Please post your local house search updates, MLS finds, on-topic ideas, and links here.
Posted by Harriet at 6:00 AM
12 comments:
Very interesting article on interest rates currently in the WaPo:
http://www.washingtonpost.com/wp-dyn/content/article/2009/01/09/AR2009010901891.html
insights on the current interest rate environment
http://www.redfin.com/VA/ANNANDALE/4464-ELAN-Ct-22003/home/9717549
Does this qualify as a bargain in this area? This area currently serves a lot of Hispanic non-English speakers in the Braddock and Annandale Terrace elementary schools. Other than this, I only know that the area to the west of 495 is "better". Any feedback would be appreciated.
Thanks!
Karthik
It looks like a good price, but I don't know the area, try using Franklymls.com and then arrange the spread-sheet by LP/tax assessment to see how large of a discount it is relative to the area.
Redfin's better for giving the results arrayed on a map, Frankly's better for giving you a sense of appropriate price, once you've identified the zip codes or school districts you want to restrict your search to.
(if my frankly link is wrong, it's correct on the frontpage of this blog)
Thanks for the info! Franklymls is much easier for research purposes.
Just found more great online calculators:
http://www.kiplinger.com/tools/housing.html
my favorite is the one that lets you compare two mortgage scenarios head to head:
http://partners.leadfusion.com/tools/kiplinger/home07/tool.fcs
Once you learn how to fiddle with it and intepret its output it's great.
8,900 Va. homeowners to see loan help after Countrywide settlement
The settlement will provide $218.8 million to allow troubled Virginia borrowers to keep their homes by freezing or cutting interest rates, refinancing or reducing principal owed, or converting to fixed-rate loans.

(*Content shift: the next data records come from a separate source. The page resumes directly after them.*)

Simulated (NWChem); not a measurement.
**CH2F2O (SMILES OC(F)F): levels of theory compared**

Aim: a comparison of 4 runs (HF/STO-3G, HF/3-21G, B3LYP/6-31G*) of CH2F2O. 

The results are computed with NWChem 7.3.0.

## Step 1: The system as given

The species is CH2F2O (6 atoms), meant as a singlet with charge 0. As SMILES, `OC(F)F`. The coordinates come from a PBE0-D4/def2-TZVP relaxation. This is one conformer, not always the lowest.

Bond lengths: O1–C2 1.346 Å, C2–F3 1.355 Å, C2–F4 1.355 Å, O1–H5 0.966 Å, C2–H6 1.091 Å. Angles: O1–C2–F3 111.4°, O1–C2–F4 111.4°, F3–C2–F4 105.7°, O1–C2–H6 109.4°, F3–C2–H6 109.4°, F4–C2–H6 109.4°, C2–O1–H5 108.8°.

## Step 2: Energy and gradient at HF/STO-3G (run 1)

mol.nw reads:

It applies to borrowers who received a subprime adjustable rate mortgage or pay-option adjustable-rate mortgage from Countrywide or its affiliates before Dec. 31, 2007, according to the attorney general.
contrarion,
So, with that settlement amount, BoA will remain solvent, right?
I'll be curious to see how many of those 8,900 borrowers are still in their homes to be "helped" by this money. Where by "helped" we really mean BoA giving money back to BoA on behalf of these borrowers... Hmmmm, still, better than nothing.
I know you all read calculated risk anyway, but this was too big not to post a link to:
Federal Home Loan Bank of Seattle
Roubini's comments (as quoted by CR) are particularly scary:
"[T]he widespread use of the FHLB system to provide liquidity – but more clearly bail out insolvent mortgage lenders – has been outright reckless. ... A system that usually provides a lending stock of about $150 billion has forked out loans amounting to over $750 billion in the last year with very little oversight of such staggering lending. The risk that this stealth bailout of many insolvent mortgage lenders will end up costing massive amounts of public money is now rising."
So, with that settlement amount, BoA will remain solvent, right?
hehe, I seriously doubt it.
BoA has overdosed on derivatives (Enron), but still on life support in the ER.
here're some
pictures (courtesy of Mike Rosen of FranklyRealty) of a home on my 'why hasn't it sold yet' list I posted a couple days ago. after seeing the pictures, i guess, it makes a bit more sense why it's not sold yet. now i agree with those who commented and think it won't get a contract before this home.
mm,
I don't know, I'm actually quite pleasantly surprised by the pictures. And given the number of agent cards on the counter, it certainly has been seen by buyers. The one major reason the second one is better is because you won't constantly bonk your head in all the bedrooms. (and you don't have to back out onto a major road). But I prefer the first one's kitchen, and actually kind of like the heavy woodpaneled basement, because it's well-done, whereas the other one looks depressingly unlit, without the warm distraction of wood. I guess they were going for the element of surprise by not posting photos of it.
I like both of those houses. The first one will need some painting though :)
I'm with you on the basement Cara. I went to an open house near Ballston a week or two ago and the basement in the house was finished with exactly the same style of wood. I loved it. I'm a sucker for nice basements though, probably due to my being a programmer (we like caves).